Exile on 9th Street

New restaurants Monsù, 943 and Paloma are trying to transform the Italian Market into a dinner destination. But will the customers support them?

It’s the evening after Peter McAndrews’s triumph on “Throwdown With Bobby Flay” and Monsù, the chef’s new Sicilian restaurant in the Italian Market, is as empty as a school cafeteria on a Sunday.

[sidebar]The kitchen sends out an arancino the size of a grapefruit, its crisp shell of fried rice stuffed with short rib and draped with a swatch of caciocavallo cheese. The sweet-pea emulsion underneath has no chance of cutting through that wrecking ball of richness, but for eight bucks you’d think Paesano’s loyalists would drop McAndrews’s Flay-beating sandwiches to try a different sort of gastro grenade. On this evening, though, the entire restaurant belongs to a lone twosome.

Next out are crespelle crowned with almost-candied tomatoes, rosemary fumes rising from a warm moat of brown butter—evidence that Damien Messina, Monsù’s chef de cuisine, knows how to pull off the kind of ample, mouth-filling dishes that typify McAndrews’s cooking at Modo Mio. There is lump crab camouflaged by soft gnocchi, a blush of tomato cream sauce and pistachio shards. Grilled lamb loin comes “in the style of the horse” (Sicilians eat that, apparently), with green olives, sun-dried tomatoes and a crepe underneath slowly absorbing all the meat juices, for just $21.

So where is everybody?

They aren’t at 943, a block and a half down 9th Street, where the white walls glow like a museum display behind the plate-glass storefront. It’s another beautiful night, but it’s the same Italian Market story: empty chairs at empty tables. Chef-owner Pascual Cancelliere hasn’t appeared on national TV, but he has something that, in this neighborhood, is just as valuable: family history. His dad, John Cancelliere (“Johnny Reds,” people called him, for his shock of red hair) owned nearby Café Longano as well as Monsù’s predecessor, the Butcher’s Café. But what Cancelliere’s Italian Market roots haven’t provided—at least in 943’s first two months—is a steady clientele.

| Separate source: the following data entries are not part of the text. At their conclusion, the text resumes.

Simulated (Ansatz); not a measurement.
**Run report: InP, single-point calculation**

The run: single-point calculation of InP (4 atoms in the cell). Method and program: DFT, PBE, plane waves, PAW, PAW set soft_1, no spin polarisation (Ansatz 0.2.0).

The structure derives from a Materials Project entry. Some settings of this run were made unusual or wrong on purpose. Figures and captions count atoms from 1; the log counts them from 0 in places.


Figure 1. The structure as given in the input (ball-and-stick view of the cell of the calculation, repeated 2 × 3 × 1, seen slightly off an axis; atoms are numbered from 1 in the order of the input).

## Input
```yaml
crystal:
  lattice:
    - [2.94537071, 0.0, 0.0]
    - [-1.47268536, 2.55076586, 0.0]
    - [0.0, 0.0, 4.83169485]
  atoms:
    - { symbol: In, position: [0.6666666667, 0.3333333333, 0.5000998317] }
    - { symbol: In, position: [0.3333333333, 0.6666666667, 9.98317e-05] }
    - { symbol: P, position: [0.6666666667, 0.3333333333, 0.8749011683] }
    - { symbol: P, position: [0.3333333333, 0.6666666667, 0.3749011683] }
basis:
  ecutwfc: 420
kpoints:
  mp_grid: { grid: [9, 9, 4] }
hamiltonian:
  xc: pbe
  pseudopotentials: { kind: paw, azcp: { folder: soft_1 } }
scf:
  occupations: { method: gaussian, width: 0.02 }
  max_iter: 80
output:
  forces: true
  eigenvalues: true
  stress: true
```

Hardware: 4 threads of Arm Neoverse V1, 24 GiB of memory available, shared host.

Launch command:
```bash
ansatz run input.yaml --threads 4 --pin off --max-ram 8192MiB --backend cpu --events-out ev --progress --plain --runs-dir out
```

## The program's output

It’s a pity. The Argentine/Italian fare at his long-in-the-works BYO is more straightforward than inspiring (which matches the service that’s more warm than informative), but there are some winners here at very attractive prices. The walnut-packed blood sausage made converts of my hesitant companions. Creamy, thin-skinned spinach ravioli were lovely to look at—and enormous. And Cancelliere’s grilled short rib might be my favorite steak in town: 15 minutes of indirect heat breaking down some of the toughness before a high-blaze finish. No marinade, no pan sauce, just the haunting muskiness of a cut that’s typically braised all day, its intense flavor amplified by this Argentine treatment.

But 943 is still finding its legs. An octopus salad featured celery, fennel, peas and saffron, but tasted unaccountably of mustard oil. And I don’t care how slow things are and how pleasant your flan is; a restaurant shouldn’t go into an evening armed with just one real dessert.

Dearth of desserts is not a problem a few blocks away at Paloma, which six months ago traded its longtime digs in the Northeast for a South Philly address. Add up all the pound cakes, cheesecakes, layer cakes and sorbets here, and the count would read about six sweet options for every customer present. Co-owner Barbara Cohan-Saavedra has an uncommon touch with the ice-cream maker—especially when she starts throwing habaneros in with strawberries, or mole with oranges—but her husband, Adan Saavedra, might be the only James Beard- nominated chef in America thumbing his cell phone in the dining room as a single party whiles away a midweek evening.

Strictly speaking, Paloma isn’t in the Italian Market, but apparently it’s close enough to suffer from its curse.